Mala v. Crown Bay Marina, Inc.

Citation58 V.I. 691
Decision Date03 December 2012
Docket NumberNo. 10–4710.,10–4710.
PartiesKelley Joseph MALA, Appellant v. CROWN BAY MARINA, INC.
CourtU.S. Court of Appeals — Third Circuit

OPINION TEXT STARTS HERE

Filed: Jan. 7, 2013.

Alan R. Feuerstein, Feuerstein & Smith, Buffalo, NY, for Appellant.

W. Mark Wilczynski, St. Thomas, VI, for Appellee.

Before: SMITH, HARDIMAN, and ROTH, Circuit Judges.

OPINION

SMITH, Circuit Judge.

Kelley Mala sued Crown Bay Marina after his boat exploded. The District Court conducted a bench trial during which Mala represented himself and after which the court rejected his negligence claims. Mala now contends that the court should have provided him with additional assistance because of his status as a pro se litigant. He also contends that the court wrongfully denied his request for a jury trial and improperly ruled on a variety of post-trial motions. We reject these contentions and we will affirm.

I

Mala is a citizen of the United States Virgin Islands. On January 6, 2005, he went for a cruise in his powerboat near St. Thomas, Virgin Islands. When his boat ran low on gas, he entered Crown Bay Marina to refuel. Mala tied the boat to one of Crown Bay's eight fueling stations and began filling his tank with an automatic gas pump. Before walking to the cash register to buy oil, Mala asked a Crown Bay attendant to watch his boat.
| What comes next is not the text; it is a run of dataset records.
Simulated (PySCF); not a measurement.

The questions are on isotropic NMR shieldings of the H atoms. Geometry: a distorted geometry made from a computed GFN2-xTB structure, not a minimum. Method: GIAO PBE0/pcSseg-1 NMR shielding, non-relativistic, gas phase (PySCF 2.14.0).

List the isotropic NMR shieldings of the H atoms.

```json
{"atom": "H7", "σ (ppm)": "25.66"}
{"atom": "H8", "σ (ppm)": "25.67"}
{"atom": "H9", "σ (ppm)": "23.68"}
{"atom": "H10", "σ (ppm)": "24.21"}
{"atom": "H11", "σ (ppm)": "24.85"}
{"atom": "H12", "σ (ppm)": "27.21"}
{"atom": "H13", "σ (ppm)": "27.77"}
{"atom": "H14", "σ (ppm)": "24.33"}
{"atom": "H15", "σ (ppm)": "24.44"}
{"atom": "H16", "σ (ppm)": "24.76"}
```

By the time Mala returned, the boat's tank was overflowing and fuel was spilling into the boat and into the water. The attendant manually shut off the pump and acknowledged that the pump had been malfunctioning in recent days. Mala began cleaning up the fuel, and at some point, the attendant provided soap and water. Mala eventually departed the marina, but as he did so, the engine caught fire and exploded. Mala was thrown into the water and was severely burned. His boat was unsalvageable.

More than a year later, Mala sued Crown Bay in the District Court of the Virgin Islands.1 Mala's pro se complaint asserted two claims: first, that Crown Bay negligently trained and supervised its attendant, and second, that Crown Bay negligently maintained its gas pump. The complaint also alleged that the District Court had admiralty and diversity jurisdiction over the case, and it requested a jury trial. At the time Mala filed the complaint, he was imprisoned in Puerto Rico. Although the record is silent on the reason for his imprisonment, it is fair to say that he is a seasoned litigant—in fact, he has filed at least twenty other pro se lawsuits.2See Appellee's Br. at 21–22.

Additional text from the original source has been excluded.